Bushidô is much older than Meiji times, but conceptually existed under different names, or better, its earlier phases, perhaps less formally codified, existed under different names. For example, it was long knonw under one of its earlier terminologies, namely "Kyûba no michi" (The way of bow and horse). It did not have all the formally codified concepts in it yet, but it certainly was not a merely mechanistic managment of riding on a horse and shooting arrows, just like kata was not merely a mechanistic performance of some movements.
In fact, the argument that even the term 'bushidô' would not exist prior to Meiji is outright absurd and shows one thing, namely that those claiming it did not have the scholarly knowledge of the sources that prove the contrary. For example, the term bushidô in the proper sense clearly appears in the legend of Torii Mototada dating from 1539-1600. How can that be if it would be a Meiji concept ? In fact, this use is clearly even pre-Tokugawa period ! The term kyûba no michi is even older !
People often refer to the 47 Rônin and that is appropriate. However, once again, the Akô Affair is by far not the first sign of bushidô. Bushidô is clearly already present in an earlier and developing form in the Heike Monogatari, which dates back to 1371.
I see several problems in the view of some who have insinuated that bushidô supposedly would be a fabrication, namely an exaggeration of the role of Nitobe. The North Americans seem to attack Nitobe based on some kind premise that he supposedly would be the original source of bushidô. Now if you do hold Nitobe as a such a source knowing that it is not true, and then prove it isn't true, all you have done is making a circle. One could as well write a book claiming that Nitobe discovered Apple Computers and then write another one to prove that is not true. It is a little bit like taking the color white knowing that it is not black, then saying that it is black, and then proving that it isn't black but white.
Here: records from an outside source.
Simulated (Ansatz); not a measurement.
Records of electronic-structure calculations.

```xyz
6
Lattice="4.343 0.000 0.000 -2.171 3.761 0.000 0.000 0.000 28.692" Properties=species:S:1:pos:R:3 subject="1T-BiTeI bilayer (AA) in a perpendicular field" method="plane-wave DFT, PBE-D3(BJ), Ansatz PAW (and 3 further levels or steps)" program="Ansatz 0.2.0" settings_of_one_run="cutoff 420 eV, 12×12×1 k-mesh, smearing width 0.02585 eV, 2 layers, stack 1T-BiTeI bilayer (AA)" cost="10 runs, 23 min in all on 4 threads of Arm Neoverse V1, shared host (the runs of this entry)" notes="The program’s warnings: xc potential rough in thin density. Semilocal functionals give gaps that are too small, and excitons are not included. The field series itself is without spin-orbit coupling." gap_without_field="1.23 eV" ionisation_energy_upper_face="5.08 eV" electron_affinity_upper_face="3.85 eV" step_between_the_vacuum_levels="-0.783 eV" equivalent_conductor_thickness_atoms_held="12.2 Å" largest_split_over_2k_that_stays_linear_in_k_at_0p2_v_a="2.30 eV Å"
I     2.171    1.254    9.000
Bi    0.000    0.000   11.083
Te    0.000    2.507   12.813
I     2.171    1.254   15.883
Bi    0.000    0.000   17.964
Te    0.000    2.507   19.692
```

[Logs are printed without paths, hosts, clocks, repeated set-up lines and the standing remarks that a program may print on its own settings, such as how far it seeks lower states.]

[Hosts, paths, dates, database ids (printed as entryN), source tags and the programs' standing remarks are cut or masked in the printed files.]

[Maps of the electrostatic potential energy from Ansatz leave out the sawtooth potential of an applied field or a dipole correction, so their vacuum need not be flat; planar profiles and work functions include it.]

People buy too much into this Nitobe hype and this Meiji Bushidô thing. In fact, one can perfectly write about Bushidô without even mentioning Nitobe. Nitobe really is not important for bushido. The only reason Nitobe is in there, is because of his importance for ... INTRODUCING THE CONCEPT OF BUSHIDO IN THE WEST !! Now that is something entirely different. Nitobe was not intended as an academic work, but as an unscientific cultural anthropological introduction of something Japanese to the West.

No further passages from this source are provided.